UPDATE: A labor agreement reached Friday will put an end to a week-long strike by concrete truck drivers in the Seattle area, The Seattle Times reported. The local Teamsters union struck a deal with five area cement suppliers, though the terms have not been disclosed.
As many as one-quarter of Seattle-area concrete truck drivers were on strike this week, and more were likely to join them, stalling construction during the city's busy summer season, according to The Seattle Times.
The 300 Teamsters who drive concrete trucks in King County had been working without a contract with five area companies since the beginning of the month. The strike had some of the 74 major construction projects underway in the city, including the Alaskan Way Viaduct replacement, waiting a week for concrete deliveries.
Details of the negotiations were not made public, but Teamsters officials said the concrete companies are not acting in good faith. Representatives of one company, CalPortland, said union demands are unreasonable and that the walk-off has harmed projects and perhaps equipment as well.
Although unions' influence in many areas of the country has dwindled, it's fairly unusual to see a full-on strike. Because of the nature of drivers' employment and service to multiple projects, they are typically not part of the trade-union project labor agreements (PLAs) that set rules for the resolution of labor disputes that arise on a job.
PLAs are collective bargaining agreements that determine what type and how many workers contractors must use on a project, as well as the wages and benefits those workers will receive. They usually forbid strikes and lockouts.

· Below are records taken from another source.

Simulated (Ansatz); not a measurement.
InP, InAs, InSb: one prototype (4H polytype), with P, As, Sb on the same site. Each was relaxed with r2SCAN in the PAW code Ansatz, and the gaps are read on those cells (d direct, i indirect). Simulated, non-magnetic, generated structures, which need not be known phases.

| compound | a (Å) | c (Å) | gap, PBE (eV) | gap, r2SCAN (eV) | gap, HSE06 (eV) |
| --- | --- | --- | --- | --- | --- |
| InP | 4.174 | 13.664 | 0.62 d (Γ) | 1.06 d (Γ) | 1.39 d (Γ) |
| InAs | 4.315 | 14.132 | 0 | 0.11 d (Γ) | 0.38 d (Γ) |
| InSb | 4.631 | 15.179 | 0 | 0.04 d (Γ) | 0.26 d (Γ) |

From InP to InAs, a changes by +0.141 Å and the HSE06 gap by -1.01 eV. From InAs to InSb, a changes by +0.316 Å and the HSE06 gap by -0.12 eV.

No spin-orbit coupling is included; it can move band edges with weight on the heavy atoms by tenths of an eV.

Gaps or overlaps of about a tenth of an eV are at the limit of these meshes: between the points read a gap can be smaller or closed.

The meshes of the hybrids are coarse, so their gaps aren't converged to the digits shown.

Construction industry groups like the Associated Builders and Contractors oppose PLAs, arguing that the agreements require nonunion employees and employers to pay into union benefits they'd otherwise have to join the union to receive. Industry groups also say PLAs often include negotiated wages that increase costs for nonunion contractors. Many trade unions counter that nonunion employers and employees should have to pay for negotiation efforts that benefit everyone working on a PLA job.
Some state governments have passed laws outlawing mandatory PLAs on state projects and prohibiting nonunion employees and employers from being forced to pay into union benefit programs. Missouri is the most recent state to ban mandatory PLAs on state-funded construction projects.